President Abraham Lincoln issued the Emancipation Proclamation on September 22, 1862—to take effect on January 1, 1863. As its name implies, the executive order declared freedom—specifically, of slaves—and authorized the deployment of freedmen as Union Troops. The key words were …

on the first day of January, in the year of our Lord one thousand eight hundred and sixty-three, all persons held as slaves within any State or designated part of a State, the people whereof shall then be in rebellion against the United States, shall be then, thenceforward, and forever free.

The proclamation named the rebellious entities as the southern states of Virginia (but not West Virginia), North Carolina, South Carolina, Georgia, Mississippi, Alabama, and Florida, and the western states of Arkansas and Texas. Finally, the order declared that “such persons [i.e. slaves] of suitable condition, will be received into the armed service of the United States.”

The Road to the Proclamation

Lincoln did not come to the Proclamation either quickly or easily. While he was on record as opposing slavery, he did not want to make a move that was independent of Congress, whose support he needed for the war. Also, as the Union went to a war footing, Lincoln was also concerned that four states in the buffer zone between North and South—Delaware, Kentucky, Maryland, and Missouri—might go over to the Confederacy if slavery was declared illegal.
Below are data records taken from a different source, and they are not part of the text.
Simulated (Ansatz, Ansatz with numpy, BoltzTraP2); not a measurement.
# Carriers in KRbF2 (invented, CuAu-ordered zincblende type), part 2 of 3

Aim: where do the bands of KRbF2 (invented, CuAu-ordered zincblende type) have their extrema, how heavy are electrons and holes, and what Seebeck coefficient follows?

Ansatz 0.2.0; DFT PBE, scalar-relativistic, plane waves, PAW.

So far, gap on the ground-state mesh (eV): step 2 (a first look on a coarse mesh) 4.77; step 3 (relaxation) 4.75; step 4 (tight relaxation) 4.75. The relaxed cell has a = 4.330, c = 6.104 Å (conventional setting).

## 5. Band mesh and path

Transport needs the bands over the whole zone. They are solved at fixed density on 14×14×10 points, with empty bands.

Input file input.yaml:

Of course, economics as well morality was at issue. Lincoln and other Northerners knew that slaves were the backbone of the Confederate economy. If they were freed, many would simply leave the plantations on which they were being used. Those who chose to remain would demand wages or insist on other compensation. The North could count on upsetting the economics of the South in a major way by any Proclamation.

Congress finally made its own move on the question in July 1862. It acted not out of ethical considerations, primarily, but from sheer military necessity. The Union needed more troops. So Congress passed legislation authorizing the freedom of any southern slave who left the Confederacy to join the Union armed forces.

Despite its limitations, the Proclamation was important politically, militarily, and historically. It was and continues to be, after all, a national document. It put an American president on record as against slavery. It loosened the underpinnings of the southern economy and gave a moral raison d'être to the war itself. What was called the “civil war” and the “war between the states” now became a war of liberation. And the proclamation set in motion expectations, on the parts of slaves and white abolitionists, that more gains would be registered in time.

Immediate Effects

By legitimizing the citizenship of blacks, and simultaneously inviting their participation in the war, Lincoln ensured his side of more troops at a time when the number of white volunteers was decreasing. In fact, African-Americans served in the Union armed forces to the extent of approximately 200,000 volunteers by the war's end. While it is true that these soldiers were segregated into African-American units and largely led by white officers, nonetheless their contributions were highly significant. The North could not have won the war without their participation.

By reframing the conflict as a war against slavery, through the Proclamation, Lincoln also neutralized the participation of England and France as combatants on the side of the South. While their dependency on the Confederacy's cotton might have inclined them to join the southern cause, the Union's formal introduction of the slavery issue made it impossible for them to do so. A majority of their own people was philosophically opposed to slavery, making support of the South politically unfeasible at home.

The Proclamation was, in other words, a master stroke from a consummate politician.